Michael Dwyer/AP
The U.S. Interior Department approved the country’s first large-scale offshore wind project Tuesday, a final hurdle that reverses course from the Trump administration and sets the stage for a major shift in the energy landscape.
This “is a significant milestone in our efforts to build a clean and more equitable energy future while addressing the climate emergency,” Interior Secretary Deb Haaland said during a press briefing. She said an expansion of wind energy is critical to President Biden’s ambitious climate goals to make the electricity sector carbon-neutral…
The project is expected to produce enough renewable electricity to power 400,000 Massachusetts homes every year while also saving ratepayers billions of dollars and reducing annual carbon dioxide emissions in the state by about 1.68 million metric tons…
Pederson called Vineyard Wind’s approval “the launch of a new industry.” More than a dozen wind farms are being developed in federal waters off the East Coast, and states along the seaboard are eager for the economic development that could bring.
Now, we’re only 29 years behind Denmark.
That’s not just a snarky remark. That opens the question, “How is it a small nation like Denmark – certainly not wealthier than the United States – becomes a leading example for energy efficiency, long-range savings for its citizens, 29 years before our government gets around to possibly enacting legislation to START OUR FIRST PROJECT?
Denmark, the other Scandinavian countries, all of western Europe is not that dissimilar from the GOUSA. They have liberals and conservatives, their conservatives lie at least as much as the Republican Party, many of their liberals are as chickenshit as the Democrats.

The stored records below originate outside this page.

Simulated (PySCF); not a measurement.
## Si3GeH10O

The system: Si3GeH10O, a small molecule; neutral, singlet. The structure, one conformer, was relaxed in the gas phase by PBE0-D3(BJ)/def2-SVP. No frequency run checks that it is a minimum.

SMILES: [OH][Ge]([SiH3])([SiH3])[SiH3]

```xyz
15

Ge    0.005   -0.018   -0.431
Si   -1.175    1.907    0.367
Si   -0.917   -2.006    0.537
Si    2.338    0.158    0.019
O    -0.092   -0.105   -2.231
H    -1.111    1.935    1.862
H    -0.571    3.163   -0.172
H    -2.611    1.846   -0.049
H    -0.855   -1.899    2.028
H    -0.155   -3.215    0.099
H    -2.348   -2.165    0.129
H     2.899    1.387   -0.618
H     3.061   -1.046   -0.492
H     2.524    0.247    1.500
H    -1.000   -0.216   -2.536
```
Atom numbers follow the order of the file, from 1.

It may be that broadly-speaking their media isn’t as cowardly as ours. But, I doubt if they’re any less profitable. I’m confident their education is broader, deeper, more thorough than the average US education – even though much is premised on an open class divide, sharp and unhidden; but, permitting a better public education than we dare to allow.
I don’t care to waste time nibbling through detailed analyses of who gets the most responsibility for the advances in energy, clean air, a better life … that take place without the participation of the United States … that don’t benefit Americans directly because our elected officials and the parties they “allow” to represent us are a social and economic mediocrity. ‘Nuff said.